The Republican spin machine is having trouble keeping up with its prime sponsor Governor Kristi Noem’s shocking flip-flop to support the long-standing Democratic proposal to repeal the state sales tax on food. After running the Governor’s Wednesday press release on her election-season promise to stop baby food and other groceries, Pat Powers has only mustered a brief commentary on the fact that neither Noem nor her challenger in the election, Representative Jamie Smith (D-15/Sioux Falls), would prohibit municipalities from extracting their penny or two of sales tax from each local grocery dollars.

Interestingly, I had this very conversation yesterday with a State Legislator who voiced the concern that for many small towns, the sales tax on food is their main source of tax revenue. South Dakota Municipalities are likely to line up against cutting a source of revenue where everyone, property owner and renter alike have some skin in the game in funding city services. Especially in communities where they just don’t have that much. Because the alternative would be higher property taxes, or new forms of revenue [Pat Powers, “Food Taxes Probably Aren’t Going to Go Completely Away. Candidates Saying NO to Stripping Municipalities of Sales Tax on Food,” Dakota War College, 2022.09.30].

This concern about denying small towns revenue from whatever overpriced groceries people are still buying at their local grocers instead of making the hour trip to Hy-Vee or Kesslers or Safeway appears to inform the initiative Dakotans for Health is proposing for the 2024 ballot. That measure would prohibit the state from taxing food, but it would not restrict municipalities from doing so.

But the arguments Powers says he heard from some unnamed legislator—main source of revenue, everyone has skin in the game, raising other taxes—do not uniquely indict a repeal of municipal food taxes. They apply to the Democratic plan that Noem has endorsed for election points as well:

  • If the revenue shortfall at the local level makes repeal of the municipal food tax a non-starter, the revenue shortfall statewide should also give us pause. The $100 million Noem says the food tax repeal will save blows a big hole in the state budget. That’s over half of our corrections budget. That’s more than the $55 million we spend to run the courts and the $36 million we spend to run the Legislature and pay other elected officials. Can we simply do away with that money and the programs they support?
  • If we have to tax food to ensure that every local citizen has “skin in the game” supporting local services like the public library and the city park, don’t we have the same obligation to tax food to ensure every South Dakotan has “skin the game” supporting state services like our state parks and universities and Highway Patrol?
  • If we can’t talk about banning city food taxes for fear that cities would be forced to fill that budget hole by increasing other taxes, aren’t Noem and the Democrats creating the same predicament for the state? Is Noem proposing a higher sales tax rate on prepared food and non-food items? Is she proposing a new property tax? Is she coming to her senses and stabilizing South Dakota’s two-legged tax stool by adding the logical third leg, a state income tax?

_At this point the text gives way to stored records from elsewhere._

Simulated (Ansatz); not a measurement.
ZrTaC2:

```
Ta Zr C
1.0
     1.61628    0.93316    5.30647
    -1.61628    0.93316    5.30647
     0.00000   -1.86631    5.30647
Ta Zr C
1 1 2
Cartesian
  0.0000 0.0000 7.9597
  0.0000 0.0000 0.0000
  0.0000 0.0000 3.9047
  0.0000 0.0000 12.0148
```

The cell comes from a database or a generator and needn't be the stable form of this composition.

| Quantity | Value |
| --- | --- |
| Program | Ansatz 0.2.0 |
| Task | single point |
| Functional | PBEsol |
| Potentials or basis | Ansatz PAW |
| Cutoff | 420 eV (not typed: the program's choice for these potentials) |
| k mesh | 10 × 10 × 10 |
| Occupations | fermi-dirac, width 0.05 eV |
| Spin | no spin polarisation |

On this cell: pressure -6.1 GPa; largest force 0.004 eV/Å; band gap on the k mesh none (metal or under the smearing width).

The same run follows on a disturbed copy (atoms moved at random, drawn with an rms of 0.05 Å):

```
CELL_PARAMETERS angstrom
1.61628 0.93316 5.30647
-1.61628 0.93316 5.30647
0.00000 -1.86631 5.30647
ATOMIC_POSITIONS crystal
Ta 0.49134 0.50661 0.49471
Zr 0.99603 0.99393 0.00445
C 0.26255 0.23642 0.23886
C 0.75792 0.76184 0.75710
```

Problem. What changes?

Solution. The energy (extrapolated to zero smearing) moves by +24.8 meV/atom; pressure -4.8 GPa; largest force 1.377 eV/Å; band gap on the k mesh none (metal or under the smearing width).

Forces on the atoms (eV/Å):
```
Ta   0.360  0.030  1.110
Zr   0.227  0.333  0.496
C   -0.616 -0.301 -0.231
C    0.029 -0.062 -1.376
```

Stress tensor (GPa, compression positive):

Maybe quashing the idea of extending the food tax repeal to the local level is Powers’s backhanded way of signaling to his divided party (or for Noem herself?) that the Governor’s proposal to repeal food tax is just an election stunt and not a real policy that she’ll fight for come January (if she’s still on the Second Floor in Pierre). Sponsored by Noem, Powers can’t say, “Noem’s food-tax repeal is bad!” but diverting to the municipal tax issue allows him to post the exact reasons for opposing any food tax repeal without sounding like he’s arguing with his patron or undermining her new Democratic campaign position.

Supporting a repeal of the state’s food tax while leaving municipal food taxes in place is, of course, a pragmatic position, which we should expect from great pragmatist Jamie Smith. Democrats have found it tough enough to get a hearing for their food-tax repeals over the years. Putting a dent in municipal revenues would make that push even harder.

But just as the arguments against repealing municipal food tax work against repealing the state food tax, the arguments that Democrats and now Kristi-Come-Lately make for repealing the state food tax make just as much sense as arguments for repealing municipal food taxes. The food tax is an immoral tax. We are taxing the basic stuff of life: baby food, bread, milk, bottled water, apples, meat, and cheese. That “skin in the game” is a pound of flesh taken from rich and poor alike, and the poor don’t have that flesh to spare. We should not fund any government services—local, state, or federal—with an immoral tax.

Governor Noem says her promised food tax repeal is about “Saving South Dakota Families“. Representative Jamie Smith and his fellow Democrats have supported repealing this immoral tax for years. But the argument against taxing food to pay for state government applies equally against taxing food to pay for local government. Passage of the Democratic plan for the state to stop taxing groceries should prompt city governments to have the same conversation about the immorality of taxing the basic stuff of life.